Classical thought on friendship is not background context for modern ideas — it is a different set of ideas operating under different assumptions, asking different questions. Reading it carefully requires suspending the belief that we know in advance what friendship is.
For Plato, the question of friendship (philia) is entangled with the question of desire. The Lysis, one of his earliest dialogues, circles the problem without resolving it: what is the basis of friendship? Like attracts like? Unlike attracts unlike? We are drawn to what we lack? The dialogue ends in aporia — acknowledged confusion — not as a failure but as a philosophical move. The point is to unsettle the assumption that we already know what friendship is. The Symposium approaches the same territory from the direction of eros, where the philosophical ascent through love culminates in the contemplation of Beauty itself. Whether this is about personal friendship, erotic love, or something else is deliberately blurred.
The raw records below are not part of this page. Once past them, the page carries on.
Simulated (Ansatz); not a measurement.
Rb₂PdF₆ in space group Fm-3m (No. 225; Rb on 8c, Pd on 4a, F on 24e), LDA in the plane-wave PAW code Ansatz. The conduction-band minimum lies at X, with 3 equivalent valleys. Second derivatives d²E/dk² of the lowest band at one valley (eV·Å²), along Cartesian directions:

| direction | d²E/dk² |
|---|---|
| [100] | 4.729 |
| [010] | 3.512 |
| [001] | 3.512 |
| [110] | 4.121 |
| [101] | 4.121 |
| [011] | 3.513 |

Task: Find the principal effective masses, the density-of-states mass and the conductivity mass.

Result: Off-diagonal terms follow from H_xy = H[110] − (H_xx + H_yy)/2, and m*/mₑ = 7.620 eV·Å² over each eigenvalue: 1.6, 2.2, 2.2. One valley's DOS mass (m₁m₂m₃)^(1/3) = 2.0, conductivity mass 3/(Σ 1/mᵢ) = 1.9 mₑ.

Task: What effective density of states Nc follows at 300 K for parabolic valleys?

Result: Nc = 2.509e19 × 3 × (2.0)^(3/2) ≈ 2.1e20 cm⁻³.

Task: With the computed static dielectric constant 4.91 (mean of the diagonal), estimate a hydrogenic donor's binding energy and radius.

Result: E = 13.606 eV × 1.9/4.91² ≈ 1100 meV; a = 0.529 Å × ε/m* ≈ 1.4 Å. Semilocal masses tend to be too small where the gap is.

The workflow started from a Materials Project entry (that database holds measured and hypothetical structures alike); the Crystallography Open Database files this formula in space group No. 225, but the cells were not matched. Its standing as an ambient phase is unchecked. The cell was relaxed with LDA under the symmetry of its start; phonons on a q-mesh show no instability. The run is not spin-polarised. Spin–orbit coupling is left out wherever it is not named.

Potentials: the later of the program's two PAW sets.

Aristotle's treatment is more systematic. The Nicomachean Ethics devotes two full books to philia, more space than to any other single topic. His taxonomy — utility, pleasure, virtue — has shaped almost every subsequent discussion. But the taxonomy can mislead. Aristotle does not think utility-friendships are fake. He thinks they are real but incomplete, and that understanding why they are incomplete requires understanding what complete friendship is. Complete friendship, for Aristotle, is between people who are good and who recognize each other's goodness. It is also mutual, and mutuality must be perceived — which is why it takes time. You cannot become close friends quickly; the relationship requires shared experience and demonstrated character.
The Roman tradition received Aristotle but transformed him. Cicero's De Amicitia is the most influential ancient treatment after Aristotle, but its tone is different — more anxious, more politically aware. Cicero wrote it in 44 BCE, months after Caesar's assassination had demonstrated how completely the bonds of amicitia could be destroyed by political crisis. The dialogue is framed as a conversation that Cicero's revered friend Laelius might have had after the death of Scipio Africanus — friendship recalled from beyond loss. Laelius argues that true friendship is possible only between good men, that it requires virtue as its foundation, and that it should not be destroyed by disagreements. But the weight of recent history presses on every page.
What separates classical friendship thought from most modern treatments is its frankness about inequality and its insistence on virtue. Classical thinkers did not think friendship between very unequal people was possible — or, if possible, that it was the same thing as friendship between equals. Aristotle acknowledges friendships between father and son, ruler and ruled, God and human — these exist, but they are asymmetrical in ways that limit reciprocity and therefore limit the friendship. This is not comfortable doctrine, but it is honest about a real tension that modern friendship ideology tends to suppress.
Classical thought also made friendship a matter of ethics rather than psychology. The question was not "how do I find and maintain friends?" but "what kind of person do I need to be in order to be a friend?" The self was the primary object of attention — not the techniques of friendship but the character that friendship requires and produces. That inversion is worth sitting with.